Thursday, March 13, 2014
Leaning Towards P.I.S.A.: Do the ends justify the means?
The P.I.S.A. exam, or Programme for Internationale Assessment was put together by the O.E.C.D. (Organisation for Economic Co-operation and Development) in 1997. The first tests were administered in 2000. They test knowledge and its applications. The tests are given to students who are between 15 years and 3 months and 16 years and 2 months. They test math, reading, science, problem solving and financial literacy. They are supposed to test skills assumed to be necessary in our global economy. In addition, surveys are also given to students, parents and schools to assess demographics.
P.I.S.A. would not be my choice "yardstick" for measuring any nation's educational system for several reasons.
1. Cultural biases may be inherent in the test and in its translation. Roughly one-half million students take the test in 65 countries. According to some opinions, the very way in which students attempt to complete the exam is largely embedded in culture. In some countries, students attempt to complete every question (Holland). In other countries, students are more likely to skip questions (Germany and Austria). Students in some nations get slaughtered, so to speak, near the end of the exam.

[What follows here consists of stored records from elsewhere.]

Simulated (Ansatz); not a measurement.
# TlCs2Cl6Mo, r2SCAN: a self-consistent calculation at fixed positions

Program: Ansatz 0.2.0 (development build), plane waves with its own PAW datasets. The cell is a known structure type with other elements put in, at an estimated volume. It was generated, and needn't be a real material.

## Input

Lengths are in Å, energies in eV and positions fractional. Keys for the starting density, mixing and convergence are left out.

2. The Test only measures children who attend school. It tells us nothing about vast inequalities of access to education. Although the U.S. is struggling to increase educational gains by sectors of our population, all children attend school.
3. China ranked #1 in the most recent P.I.S.A. ratings; yet, there are questions about whether or not its sample which is drawn largely from its stellar city of Shanghai (minus many children of migrant workers) is truly representative of the country.
Enter the P.I.S.A. Dragon!
4. If countries gear curriculum towards these tests, they can inflate their numbers, but at what cost? What gets tested will guide what is taught. Countries will game the system in so many ways that strike at the heart of the true purposes of education.
Some link SAT scores to IQ; some link them to college readiness. When I went to school, SAT scores told me more about which families had more disposable income to funnel into Stanley Kaplan and the desire to do so. After the initial P.I.S.A. tests were given, people knew the nature of the beast, so to speak. Now, scores may not so much evaluate application of knowledge as degree of test prep in the host nations.
5. Standardized tests fail to measure creativity, invention, ingenuity, social skills and other, ultimately non-measurable gems integral to "success" (a term whose very definition is highly debatable) in life. The test supposedly evaluates skills necessary in the global economy by reducing whole educational systems to basically three numbers. I wonder with much trepidation how much the world will lose by focusing on turning out little, standard-issue automatons of the corporate world. Is there any place left for philosophy, music, art, invention, that which cannot be quantified, but may be among the most beautiful and important aspects of life? Must we all wear gray, flannel suits?
If P.I.S.A. becomes the ultimate measure of the worth of a nation's educational system, so much of beauty and diversity will be lost. Pearson may profit, but persons will not.